One of the things I had not every considered that with the passage of time, I would get to bear witness to losing loved ones in my life. It never occurred to me that as I got older so did others ahead of me, and then it is time for them to go. It hasn’t gotten easier. Sadness has entered my life, and made a cozy home, but it hasn’t taken over. My family continues to find ways to find love, laughter, strength, energy and sheer will power to keep moving forward.
Only now do I realize how much I will still witness. It’s hard to see that, and I don’t want to, but I also know that inner strength comes from being prepared, acceptance and just knowing the people in my family have had amazing lives. My aunt who left us two days ago went willingly, almost insistently because she’d had a full life.

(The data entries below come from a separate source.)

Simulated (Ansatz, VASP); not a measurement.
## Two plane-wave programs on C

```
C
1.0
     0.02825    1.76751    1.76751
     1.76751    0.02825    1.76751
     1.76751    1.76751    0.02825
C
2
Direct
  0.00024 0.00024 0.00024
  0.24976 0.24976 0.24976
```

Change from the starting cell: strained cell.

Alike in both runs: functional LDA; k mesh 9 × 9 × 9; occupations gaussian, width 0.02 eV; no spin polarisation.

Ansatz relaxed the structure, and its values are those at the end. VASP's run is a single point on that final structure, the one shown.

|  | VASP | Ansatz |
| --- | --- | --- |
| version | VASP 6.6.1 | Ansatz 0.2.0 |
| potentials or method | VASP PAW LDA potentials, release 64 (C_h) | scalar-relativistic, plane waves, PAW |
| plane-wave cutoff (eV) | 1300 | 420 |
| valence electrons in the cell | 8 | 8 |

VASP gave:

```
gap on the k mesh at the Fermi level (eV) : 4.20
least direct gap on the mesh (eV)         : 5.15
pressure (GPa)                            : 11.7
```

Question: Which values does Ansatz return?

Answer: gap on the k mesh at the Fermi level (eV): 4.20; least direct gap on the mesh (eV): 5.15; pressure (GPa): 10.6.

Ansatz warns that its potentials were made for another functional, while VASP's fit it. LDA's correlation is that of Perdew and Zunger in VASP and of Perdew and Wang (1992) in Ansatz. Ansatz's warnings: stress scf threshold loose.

I don’t pretend to understand my mom’s pain as she has lost her husband, and now two sisters, the youngest and the oldest. To me, she’s always been mom, and it’s truly hard to imagine her loss. Mom is mom, but she is also a daughter, a sister, a woman. Concepts that blow my mind as I get older, and see more death than I thought I ever would. It is not an easy thing to absorb. I also know that the past few years, death has changed my family dynamic but not in a negative way. Sadness is just one layer while resilience our foundation
I wish peace upon those have left us, and strength for those of us still here. Strength to know more are coming, but also the resolve to continue loving and living.